Yet, despite some unwillingness to worship at predictable shrines, I think Newman did carry a half-visible Oxford canopy around with him for the forty-five years of his Roman Catholic life. In the seventh Dublin Discourse, for example, there is the panegyric of Oriel. It is worth citing at length for it is a typical, although by no means the most brilliant, example of Newman’s cumulative style, by which he uses cascades of words to build up an idea like a range of hills with each summit rising a little higher than the previous one, but also steers through this mountain chain in order to get into position for the next axis of aggressive advance. I say ‘aggressive’ for I find it beyond dispute that John Henry Newman, for all his portrait of that ‘parfit gentil knight’ which was his ideal of a gentleman, was a polemicist of an elegant deadliness that is met only once in a generation. The only comparable figure in this respect that I have encountered in our recent University is Professor Hugh Trevor-Roper, who deserves his nobility as Lord Dacre even more for his sword than for his robe.

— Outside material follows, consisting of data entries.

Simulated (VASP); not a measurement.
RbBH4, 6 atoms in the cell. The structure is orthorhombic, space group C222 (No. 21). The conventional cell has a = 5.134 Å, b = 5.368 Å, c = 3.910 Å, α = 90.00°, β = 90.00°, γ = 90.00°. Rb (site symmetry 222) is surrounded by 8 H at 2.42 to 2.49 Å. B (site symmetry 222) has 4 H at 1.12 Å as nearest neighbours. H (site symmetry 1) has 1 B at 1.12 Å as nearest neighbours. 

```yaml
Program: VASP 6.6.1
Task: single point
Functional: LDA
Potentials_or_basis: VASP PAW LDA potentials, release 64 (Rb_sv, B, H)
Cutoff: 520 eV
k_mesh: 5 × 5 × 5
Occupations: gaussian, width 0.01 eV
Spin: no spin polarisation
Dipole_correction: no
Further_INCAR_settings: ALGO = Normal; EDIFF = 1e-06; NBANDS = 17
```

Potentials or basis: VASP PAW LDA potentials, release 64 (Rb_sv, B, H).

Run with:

Newman’s quarry in this early part of Discourse VII was no less a figure than John Locke. Newman had perhaps a keener sense of intellectual than of ecclesiastical hierarchy, and he knew that Locke was too strong a fortress to be attacked without a considerable preliminary investment. Lesser (although by no means negligible) figures like former Lord Chancellor Brougham or Bishop Mattly of Durham he would engage more directly. Even in these lesser cases, however, there is an aesthetic pleasure in watching Newman get into position for the attack. His old adversary Dr Arnold of Rugby could hardly have prepared for a flogging with more loving care than Newman does for an intellectual joust. Just as Arnold, while rolling up his sleeves, might have referred to the eminence of the boy’s parents and the promise with which he came to the school, so Newman pays preliminary tribute to the general respect in which the right reverend prelate or the most learned lord is held and the lucidity with which he expresses his ideas; perhaps even (although not I think in the case of Brougham) to the probity of his personal life. Then comes the thrust, delivered like a matador’s deadly lunge.
But Locke, who although not well-treated by Christ Church at the time, had become almost as great a talisman for seventeenth-century Oxford as Newton had for the same period in Cambridge, could only be assaulted after a more elaborate approach march. So we have a eulogy of the recently dead Dr Copleston, Provost of Oriel in Newman’s early days and later Bishop of Llandaff, and with him of John Davison, another member of the Oriel galaxy whose devastating attack on R. L. Edgeworth’s fallacies on Professional Education was really, Newman says, an attack on the luminaries of the Edinburgh Review and behind them ‘an a far greater author … who in a past age had argued on the same side’. So the siege gun was at last in position for the engagement with Locke.
But in introducing his Irish and Catholic audience to ‘the Protestant Bishop of Llandaff’ Newman felt that he had a peg on which he could hang some of his feelings about Oriel, which had nurtured him for a quarter of a century but which in 1852 he had not seen for nearly a decade. As a further convolution he does so sufficiently archly that the name of Oriel, as though it were that of a modest mistress, is never mentioned, and I was indeed far into the passage before I was certain which college he was talking about:
In the heart of Oxford there is a small plot of ground, hemmed in by public thoroughfares, which has been in the possession of and the house of one Society for about 500 years. In the old time of Boniface VIII and John XXII, in the age of Scotus and Occam and Dante, before Wyclif or Huss had kindled those miserable fires which are still raging to the ruin of the highest interests of man, an unfortunate King of England, Edward II, flying from the field of Bannockburn, is said to have made a vow to the Blessed Virgin to found a religious house in her honour…
The visitor, whose curiosity has been excited by its present fame, gazes perhaps with something of disappointment on a collection of buildings which have with them so few of the circumstances of dignity or wealth. Broad quadrangles, high halls and chambers, ornamental cloisters, stately walls, or umbrageous gardens, a throng of students, ample reserves or a glorious history, none of these things were the portion of that old Catholic foundation; nothing in short which to the common eye sixty years ago would have given tokens of what it was to be. But it had at that time a spirit working within it, which enabled its inmates to do, amid its seeming insignificance, what no other body in the place could equal …
One of the things it did was to elect fellows solely on the basis of what Newman rather oddly described as ‘public and patriotic grounds’, and without regard not only to connection but also to university class lists. The result was that Newman’s disastrous schools results of 1820 were compensated for by his being elected a fellow of Oriel sixteen months later. For this he remained grateful, but his feelings towards that college, in spite of some fluctuations in his years of crisis, were I think based on a more lively emotion than that of gratitude. Oriel’s diversity of intellects and religious positions, as well as his memory of other colleges with broader quadrangles and more umbrageous gardens, infused much of his unrealistic hopes for what he might create in Dublin.